Remembering How 2 through a Masterclass in Language, Timing and Human Connection
Last night, I ventured through heavy Sydney rain, to see Rob Carlton’s Virgin in a Knife Fight at The Factory Theatre as part of the Sydney Comedy Festival.
I did not know what to expect, despite knowing Rob to be a consummate performer. I was not disappointed.
The marketing, quite rightly, list Rob’s many accolades. Logie-winner. Actor. Producer. Writer. MC.
He’s a performer with a long and impressive career across both Australian & International film television, theatre and live events.
But what I witnessed last night was something more intimate and far more interesting than a list of credentials.
It was a masterclass in the art of language and conscious performance. My gut response, this is what it must have been like for the audience at The Globe Theatre when William set his work in motion.
From the moment Rob stepped onto the stage, the room was with him. Not because he demanded attention, but because he earned it.
Rob’s presence was immediate, generous and precise. He understands timing, but more importantly, he understands people.
So he knows how to take an audience by the hand and lead them into a story before they have even realised they’ve agreed to follow.
Virgin in a Knife Fight is not comedy that dumbs itself down in pursuit of easy laughs. Nor is it noise masquerading as entertainment.

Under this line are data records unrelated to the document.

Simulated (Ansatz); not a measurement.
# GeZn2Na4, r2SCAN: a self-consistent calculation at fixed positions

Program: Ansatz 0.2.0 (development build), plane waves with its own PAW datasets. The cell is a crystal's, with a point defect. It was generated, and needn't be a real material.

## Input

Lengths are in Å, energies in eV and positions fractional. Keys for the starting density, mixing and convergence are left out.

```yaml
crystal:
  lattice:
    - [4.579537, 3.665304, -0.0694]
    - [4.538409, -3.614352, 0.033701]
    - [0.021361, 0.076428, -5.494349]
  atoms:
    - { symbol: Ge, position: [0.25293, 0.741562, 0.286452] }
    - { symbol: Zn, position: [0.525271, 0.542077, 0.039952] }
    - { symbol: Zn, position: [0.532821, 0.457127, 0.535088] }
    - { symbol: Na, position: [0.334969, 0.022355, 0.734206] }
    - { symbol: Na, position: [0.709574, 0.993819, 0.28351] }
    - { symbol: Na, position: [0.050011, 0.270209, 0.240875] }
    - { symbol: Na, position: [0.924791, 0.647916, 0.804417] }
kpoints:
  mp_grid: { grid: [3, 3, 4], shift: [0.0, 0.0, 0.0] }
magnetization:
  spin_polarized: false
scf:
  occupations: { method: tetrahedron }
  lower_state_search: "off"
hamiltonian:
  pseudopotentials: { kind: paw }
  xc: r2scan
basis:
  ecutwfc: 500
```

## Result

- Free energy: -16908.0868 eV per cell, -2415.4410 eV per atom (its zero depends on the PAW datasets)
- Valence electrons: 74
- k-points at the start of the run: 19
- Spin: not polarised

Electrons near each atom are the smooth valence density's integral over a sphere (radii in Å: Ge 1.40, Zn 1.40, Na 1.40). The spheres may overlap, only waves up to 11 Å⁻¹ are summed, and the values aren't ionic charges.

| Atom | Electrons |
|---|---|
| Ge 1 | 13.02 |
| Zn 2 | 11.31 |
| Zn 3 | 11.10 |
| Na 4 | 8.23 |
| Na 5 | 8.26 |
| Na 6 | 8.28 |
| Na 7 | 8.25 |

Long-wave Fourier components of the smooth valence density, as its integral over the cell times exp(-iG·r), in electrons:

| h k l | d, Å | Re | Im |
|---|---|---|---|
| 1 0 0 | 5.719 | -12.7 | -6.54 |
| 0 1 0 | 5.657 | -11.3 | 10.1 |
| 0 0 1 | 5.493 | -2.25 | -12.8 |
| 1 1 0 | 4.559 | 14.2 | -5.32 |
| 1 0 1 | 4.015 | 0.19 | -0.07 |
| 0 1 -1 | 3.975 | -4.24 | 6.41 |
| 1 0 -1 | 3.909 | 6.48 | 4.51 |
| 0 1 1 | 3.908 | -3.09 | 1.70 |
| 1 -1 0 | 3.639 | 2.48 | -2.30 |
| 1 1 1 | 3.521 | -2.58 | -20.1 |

Virgin in a Knife Fight is intelligent, crafted, emotionally alert storytelling delivered by a performer who trusts the audience enough to bring them with him.
The joy for me, watching Rob as a performer, was in the conscious construction of language, the cadence of his delivery and the connection he forms with the people in front of him.
Every pause, every shift in tone is working to artfully layer his performance.
Every story is held with the confidence of someone who knows that comedy is not the opposite of seriousness, but often one of the most powerful ways we metabolise it. And for me, it was the humanity of it.
An hour with Rob Carlton – a one man show called Virgin in a Knife Fight is vigorous, funny, heartfelt and deeply connective.
What I loved about it most? Is that he doesn’t flatten himself to be relatable. Instead, he lifts the room with intelligence, warmth and craft. That is worth leaving the house for, especially in a downpour!
In an age where so much performance is mediated, shortened, edited and algorithmically served to us, there is something quietly radical about sitting in a room with a master storyteller, like Rob, and remembering what live performance actually does.
It reconnects us – to language and each other through laughter – and ultimately, to the shared human experience of being surprised, moved and delighted in real time, by the adventures of One.
Rob Carlton’s Virgin in a Knife Fight was the best $40 I have spent in a long time. You want proof? I’m back here, blogging! :)
So, if you are in Sydney and you can make it either tonight or tomorrow night (I think Saturday is already a sell out), do yourself a favour, head out early and grab yourself a Pizza from the boys there – it is the best I’ve had outside of Italy!
And lastly, to Rob – Thank you! F*$kIng loved it!